"Airplanes are interesting toys but of no military value."
-- Marechal Ferdinand Foch, Professor of Strategy
Ecole Superieure de Guerre (1929)

The Japanese dive bomb attack on Pearl Harbor revolutionized military thinking in 1941, proving that aircraft launched from carrier decks were a legitimate and tenable threat to capital ships. The Battles of the Coral Sea and Midway reinforced this conclusion in 1942, as the U.S. Pacific Battle Fleet defeated Admiral Isoroku Yamamoto in the first naval battles fought exclusively by aircraft. These factors impelled a critical demand for more effective anti-aircraft defenses aboard military vessels, leading to the invention of the Bofors forty-millimeter gun.

Battleship Cove is pleased to announce the recent $120,000 restoration of four (4) such weapons aboard Battleship Massachusetts. The Massachusetts is the only historic naval vessel in New England to exhibit these guns, which have been completely restored to full manual mode. Of Swedish design, the Bofors 40MM mounts represented an exponential leap in anti-aircraft weaponry. Readily adopted by the U.S. Navy in the 1940's the twelve-ton mounts were originally manned by a crew of eleven sailors and aimed by a remote director.

Funded by the Marion-based defense contractor Sippican, Inc., the Bank of Fall River, and the Massachusetts Historical Commission, the project included: rehabilitation of the mechanical drives, recasting of the handwheels, sight rings, and other components, the installation of visitor safety shields, and all-weather painting. Additionally, Battleship Cove installed four-color interpretive panels describing the mounts in their historical context.
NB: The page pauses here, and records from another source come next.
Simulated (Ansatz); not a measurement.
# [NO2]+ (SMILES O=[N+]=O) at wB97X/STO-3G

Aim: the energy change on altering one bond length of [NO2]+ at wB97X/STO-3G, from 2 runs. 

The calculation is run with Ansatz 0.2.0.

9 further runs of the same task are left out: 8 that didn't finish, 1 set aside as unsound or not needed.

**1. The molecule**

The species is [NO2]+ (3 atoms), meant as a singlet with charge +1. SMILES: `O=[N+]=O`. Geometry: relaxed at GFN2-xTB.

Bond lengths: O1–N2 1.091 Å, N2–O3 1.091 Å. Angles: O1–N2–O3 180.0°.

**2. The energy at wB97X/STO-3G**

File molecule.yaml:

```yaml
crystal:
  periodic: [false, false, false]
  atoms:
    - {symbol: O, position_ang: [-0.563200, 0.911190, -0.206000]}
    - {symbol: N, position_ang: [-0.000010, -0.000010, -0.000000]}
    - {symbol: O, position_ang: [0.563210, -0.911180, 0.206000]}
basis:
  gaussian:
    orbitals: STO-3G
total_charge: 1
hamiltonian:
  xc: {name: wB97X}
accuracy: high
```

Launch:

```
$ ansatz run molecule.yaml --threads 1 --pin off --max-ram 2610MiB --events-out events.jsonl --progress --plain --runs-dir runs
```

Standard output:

Favorites among visiting schoolchildren, these interactive mounts have been refurbished to full "local mode" working order. "Unlike with other museum exhibits, the kids are encouraged to sit where a World War II crewmember sat, see through the sights and crank the handles," states Battleship Cove Preservation Officer Strafford Morss, "all for the purpose of saving the ship and crew from enemy aircraft."